Preview
In focus: Semiconductor sector
The semiconductor sector remains in focus at the start of 2024, as selected stocks have rallied amid robust results and an improving outlook. The MSCI World Semiconductors and Semiconductor Equipment Index1 outperformed the global benchmark with a 9% gain in January 2024,2 following its 89% return in 2023.3 In Asia, performance was relatively mixed, but several stocks have similarly recorded sizable year-to-date gains.
We have a broadly constructive view of the semiconductor sector, where inventory issues are potentially easing and earnings growth looks set to improve over the next 12 months. However, stock selection and valuation discipline remain key, in our view.
Investment outlook
Market sentiment has improved materially. A year ago, there were significant concerns about a hard landing due to rising inflation, tightening monetary policy response and a looming energy crisis. So far in 2024, the markets have priced in a “soft-landing” scenario. Although the economy may continue to slow, any recession is likely to be mild, and it is anticipated that central banks will begin cutting interest rates by the second quarter.
At Templeton Global Equity Group, our concern is less how macro scenarios will ultimately play out, and more about the impact that different scenarios are having on individual company valuations and expectations. We continue to strive for what we view as genuinely diversified portfolios with different types of values maturing along their respective investment cycles. This focus on fundamental, bottom-up value and long-term business forecasting remains at the heart of our investment approach, and we believe it can help lead to successful client outcomes over time despite the market’s periodic knee-jerk reactions to evolving macro conditions.

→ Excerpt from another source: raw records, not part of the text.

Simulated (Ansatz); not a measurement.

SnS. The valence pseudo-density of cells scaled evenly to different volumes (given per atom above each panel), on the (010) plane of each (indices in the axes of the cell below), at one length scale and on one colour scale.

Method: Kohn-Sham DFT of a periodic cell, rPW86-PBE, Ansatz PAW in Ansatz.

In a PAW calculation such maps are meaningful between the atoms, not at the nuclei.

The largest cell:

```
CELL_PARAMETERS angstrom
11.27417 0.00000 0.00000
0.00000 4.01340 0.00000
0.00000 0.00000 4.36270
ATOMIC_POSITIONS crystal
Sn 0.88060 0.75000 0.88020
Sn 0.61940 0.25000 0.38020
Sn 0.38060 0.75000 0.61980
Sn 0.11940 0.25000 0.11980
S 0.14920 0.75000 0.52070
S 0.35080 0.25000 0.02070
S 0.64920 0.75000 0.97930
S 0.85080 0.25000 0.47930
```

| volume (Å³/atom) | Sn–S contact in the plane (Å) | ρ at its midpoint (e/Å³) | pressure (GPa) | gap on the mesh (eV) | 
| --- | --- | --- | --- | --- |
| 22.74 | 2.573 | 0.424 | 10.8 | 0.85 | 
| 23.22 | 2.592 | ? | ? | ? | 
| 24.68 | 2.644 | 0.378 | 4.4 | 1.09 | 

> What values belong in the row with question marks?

Market review: January 2024
Global equities continued to rise in January 2024, but momentum has slowed compared to the fourth quarter of 2023, as waning optimism about central-bank rate cuts and mixed corporate results affected sentiment. As measured by MSCI Indexes in US-dollar terms, developed-market equities outperformed the global index, while emerging and frontier market equities trailed it. In terms of investment style, global growth stocks rose but global value stocks declined in January.
The market entered the new year with high hopes that major central banks, particularly the US Federal Reserve (Fed), might begin cutting benchmark rates soon. However, cautious messages by multiple Fed spokespersons during the month tempered that optimism. Subsequently, Fed Chair Jerome Powell ruled out a March cut after the latest policy meeting in late January, although confidence in the US inflationary and economic outlook remained high. The European Central Bank has similarly pushed back on rate cut expectations, even as the eurozone only narrowly avoided recession in the fourth quarter. Meanwhile, corporate results for the December quarter offered some signs of recovery but still largely pointed to persistent headwinds, with the blended US market earnings year-on-year growth still far below its five-year average.4
Endnotes
- The MSCI World Semiconductors and Semiconductor Equipment Index is composed of large and mid-cap stocks across 23 developed markets countries. Indexes are unmanaged and one cannot directly invest in them. They do not include fees, expenses or sales charges. Past performance is not an indicator or a guarantee of future results.
- Source: Bloomberg. As of February 1, 2024.
- Source: MSCI. As of December 31, 2023.
- Source: FactSet. As of February 2, 2024.
WHAT ARE THE RISKS?
All investments involve risks, including possible loss of principal.
Equity securities are subject to price fluctuation and possible loss of principal.
Small- and mid-cap stocks involve greater risks and volatility than large-cap stocks. There can be no assurance that multi-factor stock selection process will enhance performance. Exposure to such investment factors may detract from performance in some market environments, perhaps for extended periods. Active management does not ensure gains or protect against market declines.
International investments are subject to special risks, including currency fluctuations and social, economic and political uncertainties, which could increase volatility. These risks are magnified in emerging markets. Investments in companies in a specific country or region may experience greater volatility than those that are more broadly diversified geographically. The government’s participation in the economy is still high and, therefore, investments in China will be subject to larger regulatory risk levels compared to many other countries.
There are special risks associated with investments in China, Hong Kong and Taiwan, including less liquidity, expropriation, confiscatory taxation, international trade tensions, nationalization, and exchange control regulations and rapid inflation, all of which can negatively impact the fund. Investments in Taiwan could be adversely affected by its political and economic relationship with China.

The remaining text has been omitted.